Cristina, Hubert and I were driving down to a weekend birthday celebration in the Penedès in January of 2016. From Barcelona, where we had to go wasn’t a far drive and it can’t have taken more than an hour but as I drove the three of us chatted away quite happily about all and sundry. I no longer remember how or why we got there but at some point we touched on the topic of creativity and Hubert said something that I will never forget and that echoes what I believe as well. I think he and I were referring to common and received assumptions that those not directly related to the worlds of art and design, in its broadest sense, are incapable of creative thought. “Do not tell me” he went on to say empirically, “that I am not creative. Because I am! And I will beat the shit out of anyone “creatively” if I need to prove it.” I know he can…. and I could not agree more.
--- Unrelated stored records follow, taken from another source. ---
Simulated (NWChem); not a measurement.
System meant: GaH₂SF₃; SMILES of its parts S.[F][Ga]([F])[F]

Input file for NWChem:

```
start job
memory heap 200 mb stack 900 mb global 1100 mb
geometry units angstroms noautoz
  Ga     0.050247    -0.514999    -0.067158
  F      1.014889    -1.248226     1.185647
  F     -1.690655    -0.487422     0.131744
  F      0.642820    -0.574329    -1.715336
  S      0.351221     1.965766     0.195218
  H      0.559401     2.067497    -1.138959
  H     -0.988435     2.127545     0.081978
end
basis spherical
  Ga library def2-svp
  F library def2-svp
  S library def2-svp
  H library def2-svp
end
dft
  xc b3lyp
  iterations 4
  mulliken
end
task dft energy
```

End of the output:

Pablo Picasso once said that all children are born artists. Ken Robinson, in his famous speech at TED called “How schools kill creativity”, goes on to say that the innate creativity we are born with is systematically cultivated out of us as we progress through the system; a perverted and manipulative system that seeks to produce docile and obedient servants who are content to staff drab jobs and feel no compulsion to question their validity or create anything. He speaks of the multiplicity of potential and intelligence that is not only alphanumerical in its structure; despite what our established social and cultural system would have us believe.
The topic of the pros and cons of social media is a huge one. I see its dangers but I have also noticed its advantages. I have been quietly observing on Instagram the progression of those peers of mine – those without any formal education in “The Arts”, I’m referring to – as their photos improve in leaps and bounds with greater sensitivity to such issues as content, composition, lighting, colour. We all seem to be learning from each other. I think this is fantastic and a force for good. It is helping to put people back in touch with their innate creativity and forcing back that received obscurantist notion that creativity is for privileged initiates, members of an elite.
Taheer and I touched on this a few weeks back whilst having dinner at his; why aren’t children taught philosophy from day one at school? What could be more relevant than teaching people how to think?
I was most impressed to learn the other day that children in Mongolia are taught chess from a very early age as a mandatory part of their school curriculum.